Australia's limited-overs skipper Aaron Finch feels there is a potential for Matthew Wade to come higher up in the order as early as in the ICC T20 World Cup final against New Zealand later on Sunday in order to fully realise his batting abilities.
Wade and Marcus Stoinis came together when the chips were down against Pakistan in the T20 World Cup semifinal in Dubai on November 11, with the former cashing in on a dropped catch by Hasan Ali to smash three sixes off three deliveries to guide Australia into the final for the second time in the history of the tournament.
Wade finally ended up scoring an unbeaten 41 off just 17 deliveries to surpass Pakistan's score of 176 with an over to spare.
Asked about Wade's heroics in the semifinal and if there were plans to push him up the order to "fully realise his batting abilities in the final showdown", Finch said, "Yeah, potentially, we talked about it the other day. The possibility of Matt (Wade) going in a little bit further up the order especially with Shad (Pakistan leg-spinner Shadab Khan), still having a couple overs to go, but we decided to hold him back towards the end and it paid off there.

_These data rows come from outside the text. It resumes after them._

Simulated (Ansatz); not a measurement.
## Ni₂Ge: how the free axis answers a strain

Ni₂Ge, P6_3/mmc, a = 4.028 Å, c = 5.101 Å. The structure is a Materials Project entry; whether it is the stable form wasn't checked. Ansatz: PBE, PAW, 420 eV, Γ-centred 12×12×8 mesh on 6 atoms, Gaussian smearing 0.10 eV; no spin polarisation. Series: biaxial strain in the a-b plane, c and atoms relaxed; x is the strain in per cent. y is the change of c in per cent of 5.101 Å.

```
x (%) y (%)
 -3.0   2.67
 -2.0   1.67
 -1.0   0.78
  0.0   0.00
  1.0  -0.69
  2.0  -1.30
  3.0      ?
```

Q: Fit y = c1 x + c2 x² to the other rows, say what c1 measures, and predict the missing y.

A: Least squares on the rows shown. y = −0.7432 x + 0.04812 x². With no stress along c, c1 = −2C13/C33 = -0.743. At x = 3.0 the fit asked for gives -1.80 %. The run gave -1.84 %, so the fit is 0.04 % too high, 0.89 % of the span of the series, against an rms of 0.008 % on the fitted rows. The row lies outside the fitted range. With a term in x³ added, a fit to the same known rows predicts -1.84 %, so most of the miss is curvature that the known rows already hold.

"He's (Wade) someone who is really versatile in our order. We've seen him open the batting, bat at three, and now he's down at seven. He provides a huge amount of flexibility for our team," said Finch ahead of the World Cup final.
Finch said that the team was really disappointed following the loss to England in the 'Super 12' stage and he gave the boys a couple of days' off to regroup for the next league game against Bangladesh.
"Yeah, really disappointed obviously. We didn't put in our best performance. But to have a couple of days off and to have the guys regroup on what had been I suppose a really gruelling first couple of weeks of the tournament where we turned up, had some quarantine and then trained really hard in the lead-in to the tournament.
"So to have the ability to mentally and physically freshen up for a couple of days was important, but what we did talk about touring that time was staying really committed to being aggressive. We felt as though in that game (against England) we were probably just a little bit timid and got outplayed in the powerplay by Woakes in particular, who got England off to a good start. It was just about staying really aggressive.
"We understand in this format of the game that when you're up against a great opposition that they don't always allow you big opportunities to get into the game, and whether it's bat or ball, you have to really find a small edge at some point and try and drive that advantage home. I think every team plays it very similar, so we just reiterated that's how we wanted to go about it and play that way," added Finch.